Tuesday, May 29, 2012

U.S. Oil Sands raises money to start mine in Utah

As mentioned very briefly earlier, U.S. Oil Sands is a tiny Calgary company that plans to develop an oil sands mine in Utah. They have recently raised $11 million described by Bloomberg as a stock offering and the company itself as a private placement. I suppose the two aren't mutually exclusive. 

This money will supposedly be enough to allow them to start producing in 2013, getting up to a rate of 2,000 barrels per day in the same year with potential to produce "much" more. As far as I know, this would be the first oil sands operation (mine or in-situ) operating in the US of A. Read on for further details.

The company believes it can operate the mine without tailing ponds, thanks apparently to its "unique biosolvent" the sand will come out of the extraction plant as clean as beach sand. Environmentalists disagree, but they would wouldn't they?

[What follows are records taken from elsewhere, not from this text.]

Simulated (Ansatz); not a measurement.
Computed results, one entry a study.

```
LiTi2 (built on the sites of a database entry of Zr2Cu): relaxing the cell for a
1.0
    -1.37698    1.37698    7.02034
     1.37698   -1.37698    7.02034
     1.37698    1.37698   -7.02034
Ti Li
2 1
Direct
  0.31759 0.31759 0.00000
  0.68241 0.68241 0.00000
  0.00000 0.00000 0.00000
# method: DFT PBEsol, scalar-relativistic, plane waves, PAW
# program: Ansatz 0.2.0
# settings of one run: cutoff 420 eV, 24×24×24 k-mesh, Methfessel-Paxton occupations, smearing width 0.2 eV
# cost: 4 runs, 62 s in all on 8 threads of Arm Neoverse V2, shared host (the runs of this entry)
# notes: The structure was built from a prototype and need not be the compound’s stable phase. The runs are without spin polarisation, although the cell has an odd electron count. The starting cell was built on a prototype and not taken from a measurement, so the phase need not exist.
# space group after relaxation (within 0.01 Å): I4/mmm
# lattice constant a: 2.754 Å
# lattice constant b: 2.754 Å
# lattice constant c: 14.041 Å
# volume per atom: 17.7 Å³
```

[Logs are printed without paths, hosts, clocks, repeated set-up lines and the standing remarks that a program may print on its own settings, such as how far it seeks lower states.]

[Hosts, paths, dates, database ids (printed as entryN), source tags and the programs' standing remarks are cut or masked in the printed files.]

Recoverable oil in place is estimated to be 4 million barrels. The company believes that producing 700,000 barrels a year will net them $21 million. This assumes $30 a barrel for extraction and transport and (apparently) $60 a barrel realized cost.

Environmentalists say the solvent will be left behind along with left over bitumen and will wash into the ground (there is only ground water for part of the year). The company says only 1% of the solvent will be left and 4% of the bitumen. As a bonus, the sand will smell "lemony fresh" after being processed. So they're pretty much improving the environment, right?

Not sure whose side I'm on for this one. On the one hand, the environmentalists seem a little shrill and hyperbolic, in the non-mathematical sense of the word. On the other hand, U.S. Oil Sands are giving me a weird yahoo vibe that I'm not entirely sure I trust. I think I would be much more at ease with them if they would spell their name consistently, rather than US Oil Sands in some places and U.S. Oil Sands in others.